Tuesday 28 July 2015

Compact Cameras: Fuji X100T and Panasonic GM1 from Mark Farrington

I prefer these two cameras even to my Olympus OMD for photographing in the street: the smaller your camera the less you look like a photographer, and I just feel a lot less conspicuous and more relaxed doing it. People mostly ignore you, especially in touristy areas. With the Fuji you soon learn the fixed field of view (35mm full frame equivalent, f2.0) and you zoom with your feet. It feels very well made, handles pretty well, has an APSC sensor and gives reasonable results up to 3200ASA, but there's no image stabilization. The viewfinder's great for manual focussing, but I mostly rely on auto focus and shoot bursts of a few frames at 4fps when things look right. That copes with people blinking or having their hand momentarily obscuring their face. It's all nicely hair-shirt!
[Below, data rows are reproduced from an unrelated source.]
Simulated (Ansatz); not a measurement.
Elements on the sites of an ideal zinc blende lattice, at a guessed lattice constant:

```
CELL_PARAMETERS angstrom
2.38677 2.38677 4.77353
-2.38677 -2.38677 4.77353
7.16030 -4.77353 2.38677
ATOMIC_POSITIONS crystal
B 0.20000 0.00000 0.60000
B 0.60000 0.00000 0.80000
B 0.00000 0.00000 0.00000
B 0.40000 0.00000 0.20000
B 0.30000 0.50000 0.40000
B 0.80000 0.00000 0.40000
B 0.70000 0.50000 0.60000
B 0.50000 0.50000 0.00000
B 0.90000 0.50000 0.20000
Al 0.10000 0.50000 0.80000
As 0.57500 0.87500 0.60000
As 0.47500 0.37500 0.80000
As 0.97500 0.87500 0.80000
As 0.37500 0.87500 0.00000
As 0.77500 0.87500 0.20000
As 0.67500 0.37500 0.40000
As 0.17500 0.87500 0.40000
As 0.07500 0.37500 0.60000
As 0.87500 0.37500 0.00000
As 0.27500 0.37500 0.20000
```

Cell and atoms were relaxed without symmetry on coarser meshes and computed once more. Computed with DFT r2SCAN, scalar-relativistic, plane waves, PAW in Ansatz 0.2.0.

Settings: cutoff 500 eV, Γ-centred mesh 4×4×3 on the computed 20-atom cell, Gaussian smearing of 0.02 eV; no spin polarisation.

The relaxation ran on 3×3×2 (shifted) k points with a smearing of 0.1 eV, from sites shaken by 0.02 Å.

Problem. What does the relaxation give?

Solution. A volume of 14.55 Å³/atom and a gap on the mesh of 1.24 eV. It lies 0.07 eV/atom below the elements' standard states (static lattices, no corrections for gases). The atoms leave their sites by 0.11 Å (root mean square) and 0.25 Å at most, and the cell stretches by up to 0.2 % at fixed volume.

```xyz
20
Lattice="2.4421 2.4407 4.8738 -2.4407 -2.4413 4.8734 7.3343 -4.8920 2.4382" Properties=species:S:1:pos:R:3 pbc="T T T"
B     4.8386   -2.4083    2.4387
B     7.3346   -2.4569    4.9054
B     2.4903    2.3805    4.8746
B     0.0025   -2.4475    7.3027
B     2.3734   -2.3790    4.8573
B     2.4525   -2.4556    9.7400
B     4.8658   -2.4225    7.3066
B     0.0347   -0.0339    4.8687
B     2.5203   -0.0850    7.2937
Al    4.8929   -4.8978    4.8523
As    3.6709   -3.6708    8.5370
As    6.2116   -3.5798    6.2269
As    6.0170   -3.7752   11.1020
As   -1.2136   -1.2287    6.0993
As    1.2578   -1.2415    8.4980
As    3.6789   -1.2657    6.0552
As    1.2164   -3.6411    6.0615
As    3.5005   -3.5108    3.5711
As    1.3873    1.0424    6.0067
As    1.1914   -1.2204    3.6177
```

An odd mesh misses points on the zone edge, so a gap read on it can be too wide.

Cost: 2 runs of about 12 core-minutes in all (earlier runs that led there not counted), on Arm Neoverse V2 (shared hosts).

The GM1 looks just like a Point-and-Shoot, but has the same sensor as the midrange micro 4/3 mirrorless bodies. It has really fast single AF, markedly quicker than the Fuji, so is great for shooting from the hip or above your head. It has image stabilised interchangeable lenses from Panasonic (and all the Olympus lenses fit). I don't go above ASA1000. No viewfinder, but focus-and-shoot from the touch sensitive screen is really fast. It's very small with 'enthusiast' controls, so changing settings is a fiddle compared with the Fuji. Also aiding 'invisibility' for the photographer, both cameras have iPhone apps that let you shoot while it looks as though you're texting on your phone, and they have silent electronic shutters.